Donald Webster Cory
Edward Sagarin, better known by his pseudonym Donald Webster Cory, was a sociologist who played an important role in the homophile movement. He was born in 1913 in Schenectady, New York, and under his real name, Sagarin, received a Ph.D. in sociology from New York University in 1966 and became a professor of sociology at City College of the City University of New York. He wrote about homosexuality in his professional life, framing homosexuality as deviant, which was common at the time.
Under the name Cory, however, he published a 1951 book titled The Homosexual in America, which had a very different tone. This book presented gay men and lesbians as an oppressed minority and advocated for LGBTQ+ people to come out in order to achieve equal rights. The book influenced several other early leaders of the homophile movement, including Barbara Gittings and Frank Kameny. Building on the success of The Homosexual in America, he started the Cory Book Service, which distributed books with LGBTQ+ themes. He also became a contributing editor for ONE Magazine and a member of the Mattachine Society.

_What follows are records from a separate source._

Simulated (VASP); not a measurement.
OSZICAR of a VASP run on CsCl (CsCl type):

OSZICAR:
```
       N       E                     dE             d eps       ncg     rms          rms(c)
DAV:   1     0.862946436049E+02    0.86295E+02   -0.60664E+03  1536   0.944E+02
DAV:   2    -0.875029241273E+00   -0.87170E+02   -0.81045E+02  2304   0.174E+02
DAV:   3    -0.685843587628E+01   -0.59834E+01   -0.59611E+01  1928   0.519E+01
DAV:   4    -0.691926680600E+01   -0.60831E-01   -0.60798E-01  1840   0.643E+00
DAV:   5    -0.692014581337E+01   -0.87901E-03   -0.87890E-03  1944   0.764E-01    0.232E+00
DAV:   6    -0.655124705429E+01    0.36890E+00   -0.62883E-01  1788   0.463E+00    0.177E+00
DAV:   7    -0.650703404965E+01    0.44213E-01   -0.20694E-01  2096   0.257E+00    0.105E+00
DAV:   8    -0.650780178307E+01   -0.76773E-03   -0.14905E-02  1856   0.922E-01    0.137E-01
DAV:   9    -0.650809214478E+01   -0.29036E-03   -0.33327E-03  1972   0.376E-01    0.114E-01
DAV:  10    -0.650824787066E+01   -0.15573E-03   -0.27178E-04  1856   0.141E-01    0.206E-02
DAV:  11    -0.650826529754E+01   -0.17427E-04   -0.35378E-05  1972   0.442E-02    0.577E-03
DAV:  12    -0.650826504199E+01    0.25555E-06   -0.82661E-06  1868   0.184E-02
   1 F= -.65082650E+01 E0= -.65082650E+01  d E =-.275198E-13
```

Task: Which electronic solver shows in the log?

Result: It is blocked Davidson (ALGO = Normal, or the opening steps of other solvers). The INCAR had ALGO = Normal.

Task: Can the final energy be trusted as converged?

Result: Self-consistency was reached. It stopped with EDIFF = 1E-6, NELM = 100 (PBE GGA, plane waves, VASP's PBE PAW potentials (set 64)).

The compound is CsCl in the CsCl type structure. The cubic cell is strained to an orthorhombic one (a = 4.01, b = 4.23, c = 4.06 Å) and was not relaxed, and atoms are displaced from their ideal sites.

As the gay and lesbian movement became more radical, Cory became more critical. In particular, he disagreed with the belief that homosexuality was not a mental illness. Influenced by psychoanalyst Sigmund Freud, Cory thought that an unstable home life and strong attachment to one parent led to homosexuality. While he wrote in The Homosexual in America that gay people deserve fair treatment, he disliked the fact that many readers interpreted this statement to mean that homosexuality was not a mental illness. His later writings, including The Homosexual and His Society (1963) and the introduction to Albert Ellis’s book Homosexuality: Its Causes and Cures (1965), argued that gay men and lesbians were inherently compulsive and neurotic and could never be well-adjusted.
Sagarin refused to acknowledge his pseudonym, but was outed at the 1974 convention of the American Sociological Association. Speaking on a panel about homosexuality, he criticized scholarship that conflicted with his views about homosexuality and mental illness. Another panelist, Laud Humphreys, referred to him as “Mr. Cory.” After the incident, Sagarin stopped studying homosexuality professionally.
Sagarin was born with severe scoliosis, a lateral curvature of the spine. Historian Martin Duberman reports that Sagarin referred to his condition as “his posture problem…, wryly distancing himself from the memories of childhood pain.” Additionally, while Sagarin wrote about the rights of certain disabled people, including people with schizophrenia and little people, he never explicitly connected disability rights with his own experiences, reflecting another attempt to further distance himself from disability. Writing as Cory, he did not acknowledge disability at all, aside from the stigmatizing ways that he depicted all LGBTQ+ people as mentally ill. His refusal to come out as gay may be connected to his distancing from disability, demonstrating an intention to separate himself from pathologized identities in a time of significant systemic ableism and homophobia.